Sliders & Magic Bitboards

For leapers (Knights and Kings), move generation is simple because they jump over other pieces. We can precompute all possible attacks for all 64 squares (see Leaper Attacks).

But for sliding pieces (Rooks, Bishops, and Queens), the situation is complex: their moves depend on the current state of the board. A rook’s ray of attack stops when it hits another piece (a “blocker”).

The Problem with Raycasting

The traditional way to generate sliding moves is Raycasting: from the piece’s square, step in a direction (e.g., North) one square at a time until you hit the edge of the board or another piece.

While simple, raycasting is slow because it involves many loops and if statements (branching). In a highly optimized chess engine, we want to generate moves in $O(1)$ time — instantly, without loops.

The Solution: Magic Bitboards

We want to precalculate attacks and store them in a lookup table. Ideally, we could just say: Attacks = LookupTable[Square][Occupancy]

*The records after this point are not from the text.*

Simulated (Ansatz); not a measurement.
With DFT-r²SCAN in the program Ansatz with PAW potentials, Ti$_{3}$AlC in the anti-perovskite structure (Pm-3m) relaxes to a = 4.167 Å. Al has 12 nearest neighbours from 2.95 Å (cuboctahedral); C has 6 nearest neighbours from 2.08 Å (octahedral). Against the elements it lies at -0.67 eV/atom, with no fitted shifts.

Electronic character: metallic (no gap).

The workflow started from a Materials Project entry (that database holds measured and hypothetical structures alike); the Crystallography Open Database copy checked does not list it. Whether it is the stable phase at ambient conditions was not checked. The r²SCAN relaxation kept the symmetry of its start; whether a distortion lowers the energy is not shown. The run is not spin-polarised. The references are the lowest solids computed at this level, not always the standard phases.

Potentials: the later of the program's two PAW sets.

However, the Occupancy (where pieces are on the board) is a 64-bit number. A lookup table with $2^{64}$ entries would require 16 Exabytes of RAM! We need to compress this data. Magic Bitboards is a technique that achieves exactly this using perfect hashing.

Step 1: Relevant Occupancy (Masking)

For any given square, a sliding piece only cares about a small subset of the board. Look at a Rook on e4. Does it care about a piece on a8? No. It only cares about pieces on the e file and the 4 rank.

Furthermore, it doesn’t care about pieces on the very edge of the board. Why? Because whether the edge square is empty or occupied, the rook’s attack will stop there anyway.

By applying a “Mask”, we extract only the Relevant Occupancy. For a Rook, the maximum number of relevant squares is 12 (on d4 for example). For a Bishop, it’s 9.

graph TD
    A[Full 64-bit Occupancy] -->|Bitwise AND with Mask| B[Relevant Occupancy<br>Max 12 bits set]

Step 2: The Magic Hash

We now have a 64-bit number, but only up to 12 specific bits might be 1. All other bits are 0. There are $2^{12} = 4096$ possible blocker combinations for a Rook on the worst-case square. We want an array of size 4096.

But how do we map our scattered 12 bits to a dense index from 0 to 4095? We use a Magic Number and a mathematical trick: multiplication.

When you multiply the Relevant Occupancy by a carefully chosen 64-bit Magic Number, the 12 scattered bits are shifted and added together, “magically” collecting at the very top (most significant bits) of the 64-bit result.

We then shift these bits back down to get our index:

val index = (RelevantOccupancy * MagicNumber) >>> (64 - 12)

graph LR
    A[Relevant Occupancy<br>Scattered Bits] -->|Multiply by Magic Number| B[Garbage + Dense Bits at Top]
    B -->|Bitwise Unsigned Shift Right >>>| C[Clean Index 0...4095]

Where do Magic Numbers come from?

They are found via brute force! When starting the engine project, we write a script that generates random 64-bit numbers and tests them. If a number maps every possible blocker combination to a unique index without any collisions, we’ve found a “Magic Number” for that square! These numbers are hardcoded into the engine.

The Final Lookup

Once the engine initializes, it precomputes all attacks using slow raycasting and saves them in arrays (BishopTable and RookTable).

During the actual game search, finding a sliding attack takes just a few bitwise operations:

def rookAttacks(sq: Square, occupancy: Bitboard): Bitboard =
  val occ = occupancy & RookMasks(sq.index)
  val index = ((occ.value * RookMagics(sq.index)) >>> (64 - RookRelevantBits(sq.index))).toInt
  RookTable(RookOffsets(sq.index) + index)

This $O(1)$ lookup is what makes modern chess engines incredibly fast, allowing them to evaluate millions of positions per second. Queens simply combine the results of both Rook and Bishop lookups.